As a leading educator for the CFP curriculum itself, the organization is especially well positioned to take students into its CFP program and then extend their education beyond with post-CFP specializations. The depth of the American College’s niche programs also allows it to attract the growing number of new financial planning professionals who begin their careers having already completed their CFP curriculum in college, but now need to focus and specialize beyond that point to build their career. Yet despite all of this, when the College announced its latest ChFC changes, it still spent as much time bashing the CFP marks as it did talking about how the ChFC extends educationally beyond them.

Nonetheless, a strategic shift to explicitly focus on delivering the CFP certification as a uniform base (growing its CFP enrollees), and a wide range of post-CFP certification specializations (along with “pre-CFP” programs like its Paraplanner certificate) beyond that point, is arguably not all that significant in the substance of the American College’s programs, although it is clearly a dramatic shift in focus and messaging that is long overdue.

The approach would allow the American College to work constructively with the CFP Board, continue to grow its key CFP enrollment without simultaneously bashing the designation and build an ever-widening base of focused niche and specialization knowledge that can improve outcomes for consumers through better-educated advisors while simultaneously providing todays undifferentiated advisors a clearer and more structured path to find their niche/specialization.

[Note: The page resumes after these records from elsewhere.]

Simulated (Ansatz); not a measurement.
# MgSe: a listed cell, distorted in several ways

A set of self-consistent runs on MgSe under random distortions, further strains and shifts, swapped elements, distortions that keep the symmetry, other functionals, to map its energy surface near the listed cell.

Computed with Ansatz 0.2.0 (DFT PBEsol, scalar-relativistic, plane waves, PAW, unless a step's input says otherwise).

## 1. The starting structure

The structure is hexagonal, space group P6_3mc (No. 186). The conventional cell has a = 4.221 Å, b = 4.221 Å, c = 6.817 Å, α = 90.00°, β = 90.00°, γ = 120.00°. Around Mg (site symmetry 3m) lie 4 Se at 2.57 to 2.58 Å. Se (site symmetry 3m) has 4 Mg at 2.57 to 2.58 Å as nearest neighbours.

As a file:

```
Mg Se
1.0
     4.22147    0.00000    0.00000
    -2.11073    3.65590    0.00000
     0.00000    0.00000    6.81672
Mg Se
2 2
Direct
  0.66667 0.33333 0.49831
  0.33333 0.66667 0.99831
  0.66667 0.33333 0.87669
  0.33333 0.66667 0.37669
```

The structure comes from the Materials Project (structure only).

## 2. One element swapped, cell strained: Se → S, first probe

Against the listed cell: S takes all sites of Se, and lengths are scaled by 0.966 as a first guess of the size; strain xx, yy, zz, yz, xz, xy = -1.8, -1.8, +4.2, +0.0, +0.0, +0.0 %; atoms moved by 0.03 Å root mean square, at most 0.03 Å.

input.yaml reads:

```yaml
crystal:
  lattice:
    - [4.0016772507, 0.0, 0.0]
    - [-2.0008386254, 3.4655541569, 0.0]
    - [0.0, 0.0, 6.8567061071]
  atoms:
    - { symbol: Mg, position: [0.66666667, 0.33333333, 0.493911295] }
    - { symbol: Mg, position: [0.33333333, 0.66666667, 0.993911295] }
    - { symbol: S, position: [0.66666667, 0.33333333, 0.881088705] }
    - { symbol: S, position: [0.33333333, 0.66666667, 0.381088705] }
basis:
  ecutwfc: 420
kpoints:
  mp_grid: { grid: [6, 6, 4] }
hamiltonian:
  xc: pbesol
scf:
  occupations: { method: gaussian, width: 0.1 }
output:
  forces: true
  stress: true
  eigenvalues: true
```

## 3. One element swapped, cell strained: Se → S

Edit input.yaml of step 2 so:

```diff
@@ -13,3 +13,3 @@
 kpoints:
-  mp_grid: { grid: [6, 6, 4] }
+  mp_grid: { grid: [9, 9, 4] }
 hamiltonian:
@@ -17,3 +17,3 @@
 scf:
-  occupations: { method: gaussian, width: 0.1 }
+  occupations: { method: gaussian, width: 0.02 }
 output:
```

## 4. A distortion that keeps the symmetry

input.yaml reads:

Personally, though, I’ll admit that as an alumnus of the American College myself, I’d just like to stop being ashamed of where I got my own designations and a Master’s degree, and instead be an alumnus of an institution of which I’m proud. I’d like it to be one that recognizes that the emerging profession of financial planning is simply an extension of founder Solomon Huebner’s vision of elevating life insurance salesmanship to a profession, and in turn calls for Huebner’s never-ending “quest for expert knowledge” to be fulfilled through both a profession defined by one uniform minimum standard for competency and a myriad of ways to specialize with post-CFP education in niches and specializations beyond.